But what happens when you open a window? Two windows? Four windows?
At that point in the pile of questions, I could feel old instincts bubble up from the depths. The math behind those instincts—gone. Not completely, maybe, but like athletic activities the impulsive (muscle) memories are still there, even if the capacity is diminished. Also like athletic activities, you learn to distill the things you really need to do to compete from the entire set of things you can do. Can't jump over people in basketball? That's OK. Learn to fake, and then jump around the other players. Can't do all the calculus or finite element analysis anymore? That's OK. Focus on the parts of a problem that you know well, and tune your model for that.

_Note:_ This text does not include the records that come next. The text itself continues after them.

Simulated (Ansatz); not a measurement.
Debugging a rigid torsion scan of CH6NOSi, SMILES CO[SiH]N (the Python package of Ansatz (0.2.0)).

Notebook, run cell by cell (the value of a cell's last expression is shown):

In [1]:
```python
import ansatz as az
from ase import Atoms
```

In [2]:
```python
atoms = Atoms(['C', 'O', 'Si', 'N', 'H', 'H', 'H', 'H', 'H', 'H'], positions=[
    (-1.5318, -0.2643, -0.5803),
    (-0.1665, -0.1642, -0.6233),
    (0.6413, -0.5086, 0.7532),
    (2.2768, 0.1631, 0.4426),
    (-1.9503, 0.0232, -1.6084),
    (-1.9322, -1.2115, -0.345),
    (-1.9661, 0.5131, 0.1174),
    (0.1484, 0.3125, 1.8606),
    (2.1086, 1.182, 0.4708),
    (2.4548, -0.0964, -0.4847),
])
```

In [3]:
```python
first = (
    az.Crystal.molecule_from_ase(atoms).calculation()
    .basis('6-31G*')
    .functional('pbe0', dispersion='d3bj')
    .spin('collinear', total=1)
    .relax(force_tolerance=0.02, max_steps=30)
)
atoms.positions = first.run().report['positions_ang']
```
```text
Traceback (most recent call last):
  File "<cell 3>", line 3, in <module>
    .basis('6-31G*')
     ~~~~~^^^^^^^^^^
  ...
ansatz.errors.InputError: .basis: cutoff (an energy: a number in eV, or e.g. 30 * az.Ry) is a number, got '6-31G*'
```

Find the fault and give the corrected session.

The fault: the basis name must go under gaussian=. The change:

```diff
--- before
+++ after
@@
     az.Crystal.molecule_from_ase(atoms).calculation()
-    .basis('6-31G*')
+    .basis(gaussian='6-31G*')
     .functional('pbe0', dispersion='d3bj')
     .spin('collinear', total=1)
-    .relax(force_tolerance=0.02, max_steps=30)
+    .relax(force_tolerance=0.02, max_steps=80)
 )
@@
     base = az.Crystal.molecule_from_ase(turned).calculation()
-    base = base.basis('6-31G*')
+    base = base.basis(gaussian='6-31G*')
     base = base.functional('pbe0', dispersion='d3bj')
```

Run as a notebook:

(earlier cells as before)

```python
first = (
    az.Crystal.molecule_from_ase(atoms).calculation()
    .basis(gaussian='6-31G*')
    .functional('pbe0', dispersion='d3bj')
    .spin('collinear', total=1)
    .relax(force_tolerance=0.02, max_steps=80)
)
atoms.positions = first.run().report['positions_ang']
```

Forget it. This is all a lead up to me drawing pictures to make sense of a problem:
The pictures are trash, but they conjured up long buried memories from differential equations and aerodynamics classes when I could (maybe) draw or code Real Solutions to airflow problems. The Real Solutions are gone. I haven't had to solve a differential equation since I don't know when. (This doesn't diminish the need to learn how to solve those problems. I want engineers that can solve the problems that I have for them, but I also want engineers who learned to survive through training that was harder than what they might see in the field.) But I could feel the intuitive solutions still. I could remember some of the effects of pressure and velocity—static points and choke points and so on.
I could remember, last semester of grad school, taking a boundary layer theory class. And even though it was one of the hardest classes I ever took, I did relatively well in it. Boundary layer theory isn't done—people are still working out why fluids behave the way they do when flows get closer and closer and closer to something that they have to flow over and and around. In that class with sometimes no definitive answers, we could go as far as we wanted to understand the problems we were presented with, and read as much as we wanted to write papers about what we encountered. For someone who likes to revolt against established systems, being asked to learn as much as I wanted was a gift compared to the rest of the classes that focused on scores for this and that rolling up to a composite score that would be compared to the rest of the class for a grade. Grades never interested me much. Picking up a skill or seeing how far I could run in a field was more interesting.
Flow. The physics are easy, and the implementation is hard. Part of me wants to sit down and read more about it—to see what I understand with an older perspective. The majority, though, would like to avoid pain.
Middle age is funny—a sort of recognition of the capabilities that are no more combined with a recognition of the capabilities I can't be bothered to care about—a sort of place where the flow encounters an immovable object and either redirects itself or stops, depending on the math that I am too tired to worry about.